One of the most profound influences on the way we behave in relationships is our early attachment patterns. As children, the attachment patterns we formed were based on adaptations we made in order to feel secure in our environment. The ways we were cared for and related to by our parents or primary caretakers led us to develop an “internal working model” of how others are likely to react to us and how we should react to have our needs met.
If we had parents who were emotionally available and attuned to us, we most likely formed a secure attachment. However, if we had a parent who was emotionally or physically rejecting, absent, or inattentive to our needs, we may have formed an avoidant attachment pattern in which we felt like we had to take care of ourselves.
In this case, we may have found that the best way to get our needs met was to act like we didn’t have any. We may even have disconnected from our own awareness of our needs. If we had a parent who sometimes met our needs but other times was intrusive or emotionally draining by acting out of their own need, we may have formed an ambivalent/anxious attachment pattern in which we became confused and preoccupied. We may have had to cling or seek reassurance, fearing our needs would not get met.
As we grow up, these early attachment patterns may become models for how we expect relationships to work throughout our lives. The behaviors and defenses we formed as a result of these childhood dynamics sometimes go on to influence us in our relationships. People who experienced an avoidant attachment with a parent will likely go on to form a dismissive attachment pattern in their adult romantic relationship. A person with an ambivalent/anxious attachment pattern as a child will be prone to form a preoccupied attachment.
Many people are curious about which attachment category applies to them along with the psychological defenses they’ve formed that interfere with their relationships. But before we get into how each of these attachment patterns manifest themselves in a relationship, it’s important to note that we aren’t always right about identifying which category of attachment best applies to us and our relationships.
In this article, I’ll try to illuminate what dismissive and preoccupied attachment styles look like, but also why it’s challenging for people to correctly determine their attachment pattern. This process is beneficial because if a person can accurately identify their pattern, they can start to take steps to form more secure attachments, challenge their defensive adaptations, and enjoy closer, more satisfying relationships.
When a child experiences an avoidant attachment pattern, they develop a tendency to feel pseudo-independent. They learned to take care of themselves or self-parent. Their early environment triggered them to disconnect from their needs because it felt painful or shameful to experience them when expressing them led to no response.
As adults, these individuals maintain a sense of disconnection to protect themselves from painful emotions. They even denigrate others for having needs. As a result, they may feel blank or directionless in relation to their wants. Their desires feel problematic or uncomfortable, because of the shame they would feel to not have their wants fulfilled or their needs met.

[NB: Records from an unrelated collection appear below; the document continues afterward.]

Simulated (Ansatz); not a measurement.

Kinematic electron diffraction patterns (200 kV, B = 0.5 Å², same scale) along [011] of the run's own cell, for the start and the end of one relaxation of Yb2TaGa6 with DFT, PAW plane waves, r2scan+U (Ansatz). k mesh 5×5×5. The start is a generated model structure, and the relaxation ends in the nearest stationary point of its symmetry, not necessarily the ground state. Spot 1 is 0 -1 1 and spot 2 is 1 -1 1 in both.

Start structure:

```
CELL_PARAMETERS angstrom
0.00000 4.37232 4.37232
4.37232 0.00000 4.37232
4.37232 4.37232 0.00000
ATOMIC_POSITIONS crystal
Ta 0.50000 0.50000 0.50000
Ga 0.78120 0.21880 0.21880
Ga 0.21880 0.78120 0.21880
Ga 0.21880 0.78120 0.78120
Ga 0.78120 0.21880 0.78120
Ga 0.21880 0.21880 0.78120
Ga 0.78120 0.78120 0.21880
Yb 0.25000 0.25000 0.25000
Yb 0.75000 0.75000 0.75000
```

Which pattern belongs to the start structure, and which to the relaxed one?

People with a dismissive attachment pattern tend to be the “distancer” in their relationship. They may be more emotionally unavailable or even seek isolation. Their partners may complain that they are not there for them or interested in meeting their wants or needs. This is in large part because a dismissively attached individual has learned to be self-contained. Since they’ve learned to shield their own wants and needs from others, they have trouble understanding when someone else wants or needs something from them.
People with a dismissive-avoidant attachment tend to be more inward and deny the importance of being close to someone else. They may be psychologically defended and easily inclined to shut down emotionally. They may also struggle to understand or identify the emotional needs of others and themselves.
Some people find it easy to label their partner as having a dismissive attachment pattern, however, it’s not always easy to see this pattern in yourself. For instance, when someone with a dismissive attachment pattern feels a need, they often assume they’re being too needy instead of realizing that this is a basic human response. In addition, they may feel aloof or like the distancer when they’re being pursued by their partner, but if they feel rejected, they may feel extremely anxious. They may be a distancer in their relationship, but when their partner pulls away, they become insecure and start to pursue.
Babies who were identified as having an avoidant attachment style often showed little outward reaction to a parent’s absence, however, a heart monitor revealed an elevated heart rate as a marker of their anxiety. Similarly, an adult with a dismissive attachment still experiences anxiety and still wants security, but their learned mode of relating is clouding their natural desire and tolerance for closeness. They feel unclear about what they want and need from others, and they are afraid of the unbearable shame of not feeling important enough to attend to. Because of this confusion, they may incorrectly identify their attachment pattern as anxious.
A person with a preoccupied attachment is often seen as the “pursuer” in a relationship. They may feel like they need to make an active effort to get what they want and therefore, can sometimes engage in behavior patterns that seem clingy, controlling, or intrusive. Because they’re used to not having their needs met consistently or in an attuned or sensitive manner, they may often feel insecure, jealous, or nervous about the state of their relationship. They may have a tendency to look to their partner to “rescue” or “complete” them.
An anxiously attached person assumes they want closeness but engages in patterns that actually leave a certain amount of emotional turmoil and distance. Although they may perceive themselves as feeling real love toward their partner, they may actually be experiencing emotional hunger. Their actions, which are often based on desperation or insecurity, exacerbate their own fears of distance or rejection. When their partner does come closer or gives them what they want, they may react in unconscious ways that push their partner away or create distance. They may find that their true tolerance for intimacy is much smaller than they thought because real love and closeness would challenge their core beliefs about themselves and relationships. Therefore, while they may believe they want security, they actually feel compelled to remain in a state of anxiety.
In general, an insecure attachment pattern on either side of the spectrum can leave us with skewed ideas about ourselves, about how others are likely to treat us and how much love and care we deserve. A dismissive person may believe they need more space, while a preoccupied person may think they need more closeness. In reality, most of us maintain a fundamental belief that we are unworthy or incapable of getting the love we want and need, and we form core defenses that uphold that belief. If we can be open to knowing our attachment pattern and learning the behaviors that get in the way of having the love we say we want, we can start to forge a path toward security and form healthier, more rewarding long-term relationships. We can challenge our old way of thinking about ourselves and begin to internalize a new image of ourselves as lovable and worthy of love.